First-time buyers can’t seem to catch a break. It isn’t bad enough that the amount of affordable, entry-level homes on the market is at bottom-of-the-barrel levels. The stiffest competition for these first-time buyers isn’t even other buyers, but investors looking to purchase these homes and then rent them out.
Part of the reason why first-time buyers can’t seem to outbid these investors is simple; the investors just have more money to spend. As Realtor.com reports, the typical buyer of an investment home in 2015 had a median household income of $95,800, a substantially higher amount that median-income households and primary residence buyers. Additionally, investment buyers are more likely to pay cash for a home or, if they do need to take out a mortgage, they put down more than 20 percent. The average down payment for an investor was 26 percent whereas the average for an owner-occupier was only 11 percent. This,combined with much higher credit scores, means it is very hard for a ordinary buyer of one of these entry-level homes to compete.
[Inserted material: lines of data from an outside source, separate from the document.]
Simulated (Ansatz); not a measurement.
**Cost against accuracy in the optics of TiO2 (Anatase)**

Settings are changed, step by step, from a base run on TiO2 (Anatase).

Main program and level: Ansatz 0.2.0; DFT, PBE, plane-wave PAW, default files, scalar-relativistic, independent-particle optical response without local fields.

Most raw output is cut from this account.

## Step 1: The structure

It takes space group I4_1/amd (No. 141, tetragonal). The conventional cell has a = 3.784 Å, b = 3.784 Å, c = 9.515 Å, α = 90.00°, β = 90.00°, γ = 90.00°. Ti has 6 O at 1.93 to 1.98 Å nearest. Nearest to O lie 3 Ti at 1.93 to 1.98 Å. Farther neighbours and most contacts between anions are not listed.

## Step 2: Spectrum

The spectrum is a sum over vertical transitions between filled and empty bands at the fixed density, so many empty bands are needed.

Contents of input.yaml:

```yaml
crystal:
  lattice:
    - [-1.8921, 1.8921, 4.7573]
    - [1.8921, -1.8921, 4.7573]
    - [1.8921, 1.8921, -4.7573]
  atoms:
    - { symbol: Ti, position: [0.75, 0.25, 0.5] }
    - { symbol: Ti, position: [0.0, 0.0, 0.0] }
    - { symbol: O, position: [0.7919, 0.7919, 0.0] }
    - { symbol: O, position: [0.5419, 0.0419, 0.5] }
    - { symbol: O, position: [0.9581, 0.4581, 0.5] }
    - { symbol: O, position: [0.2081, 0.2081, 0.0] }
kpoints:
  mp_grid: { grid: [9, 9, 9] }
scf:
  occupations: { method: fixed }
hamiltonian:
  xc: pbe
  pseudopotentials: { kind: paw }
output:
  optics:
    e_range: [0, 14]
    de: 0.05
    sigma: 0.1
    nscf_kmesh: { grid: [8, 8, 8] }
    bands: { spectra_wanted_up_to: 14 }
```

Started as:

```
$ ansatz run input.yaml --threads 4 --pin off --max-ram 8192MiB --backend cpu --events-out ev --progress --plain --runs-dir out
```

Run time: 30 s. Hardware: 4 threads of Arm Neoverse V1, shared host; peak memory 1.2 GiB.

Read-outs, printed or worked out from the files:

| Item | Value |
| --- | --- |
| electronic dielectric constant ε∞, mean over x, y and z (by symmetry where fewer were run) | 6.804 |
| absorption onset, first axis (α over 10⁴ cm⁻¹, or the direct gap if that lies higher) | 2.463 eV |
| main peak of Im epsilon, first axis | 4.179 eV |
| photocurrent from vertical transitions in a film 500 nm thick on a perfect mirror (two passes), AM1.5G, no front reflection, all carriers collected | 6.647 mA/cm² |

The main reason these investors are so keen to scoop up these properties is rental income. With near-zero interest rates and a record number of renters in the U.S. in 2015, it becomes apparent why people are interested in owning a rental property of their own.
Unfortunately, the climate doesn’t look as if it will change anytime soon. Those with higher income and good credit are more likely to purchase an investment or vacation home, leaving an even tighter inventory for entry-level buyers.